Expected rain spurs worry that Arava oil will spread

Rains forecast for Tuesday have put environmentalists on edge, as it will affect fragile local ecosystem.

OIL SLICKS from the burst Eilat-Ashkelon pipeline blacken the Evrona Nature Reserve, threaten vegetation and endanger wildlife. (photo credit: NIV ELIS)
OIL SLICKS from the burst Eilat-Ashkelon pipeline blacken the Evrona Nature Reserve, threaten vegetation and endanger wildlife.
(photo credit: NIV ELIS)
Just a few minutes drive north of Eilat, the air already reeks of oil. The arid bouquet of sand and acacia trees one expects in the valley, flanked by red mountains in Jordan and sandstone in Israel, has taken on the aroma of a gas station as streams of black oil snake their way through river beds.
Government clean-up crews are already working to remove the besmirched sand caused by Wednesday’s break in the Eilat-Ashkelon pipeline that poured thousands of liters of oil into the desert. It is arguably the worst environmental disaster in Israel’s history.
Though the Environmental Protection Ministry has sucked up 1,000 cu.m. of the spilled oil in the Evrona Nature Reserve already and transferred 8,500 tons of contaminated soil into the Nimra landfill, rains forecast for Tuesday have put environmentalists on edge.
“If the rain causes floods, that will take the oil east and south, and deep into the soil. It will spread out and it will be more difficult to deal with,” said Elli Groner academic director of the Arava Institute for Environmental Studies.
Already the situation is worrying.
The scant life that flourishes in the desert depends on water, which naturally flows to the lowest points in the land. The same grooves that pull water, however, pull oil, meaning that the spilled crude is spreading directly to the vegetation.
“If you take a satellite photo, you see that the oil is following the trees,” Groner said. “Wherever there are trees, there is oil around them and they will be poisoned by the oil, and hundreds of them will die within a few months.”
If that happens, there is no saying exactly how it will affect the fragile local ecosystem. The trees and other vegetation provide food for gazelles, insects and other wildlife. Killing them could collapse the whole ecosystem, he said.

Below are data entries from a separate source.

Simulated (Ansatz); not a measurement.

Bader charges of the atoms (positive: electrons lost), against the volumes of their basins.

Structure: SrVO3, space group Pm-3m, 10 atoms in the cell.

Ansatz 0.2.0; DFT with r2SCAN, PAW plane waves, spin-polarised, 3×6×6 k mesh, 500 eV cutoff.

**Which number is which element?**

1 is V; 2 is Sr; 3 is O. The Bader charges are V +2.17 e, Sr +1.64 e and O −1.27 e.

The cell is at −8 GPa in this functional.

Similarly worrying is the possibility that the rain will spread the oil into the gulf. The spill is on the “wrong side” of the watershed that leads to the Red Sea, with its coral and fish, and it could have similarly disastrous results there.
But Dr. Hanan Ginat, a geologist at the Dead Sea and Arava Science Center, says that chances of rain pushing the oil into the groundwater or the gulf are fairly low.
A different concern, he says, is what to do with the oil that remains in the desert. Further action to evacuate polluted soil with tractors and heavy machinery may end up doing just as much damage.
The spill happened just days before the Eilat-Eilot Green Energy conference, which was meant to promote alternative fuels and celebrate Israel’s achievements. For example, the whole area from Eilat to the Dead Sea is on track to be fully solar-powered by 2016.
“The State of Israel is literally pissing oil on the Eilat-Eilot renewable energy solar parade,” said Yosef Abramowitz, a solar pioneer and a member of the conference’s steering committee.
“This ecological disaster is a crude reminder that 99 percent of Israel’s energy for power and for transportation is this poison,” he added. “This government has utterly failed the environmental sensibilities of its citizens and has driven business out of the country, [including] most solar power companies and the electric car.”
Abramowitz called on politicians running in the upcoming elections to commit Israel to reach 20% renewable energy by 2020, as the EU has pledged.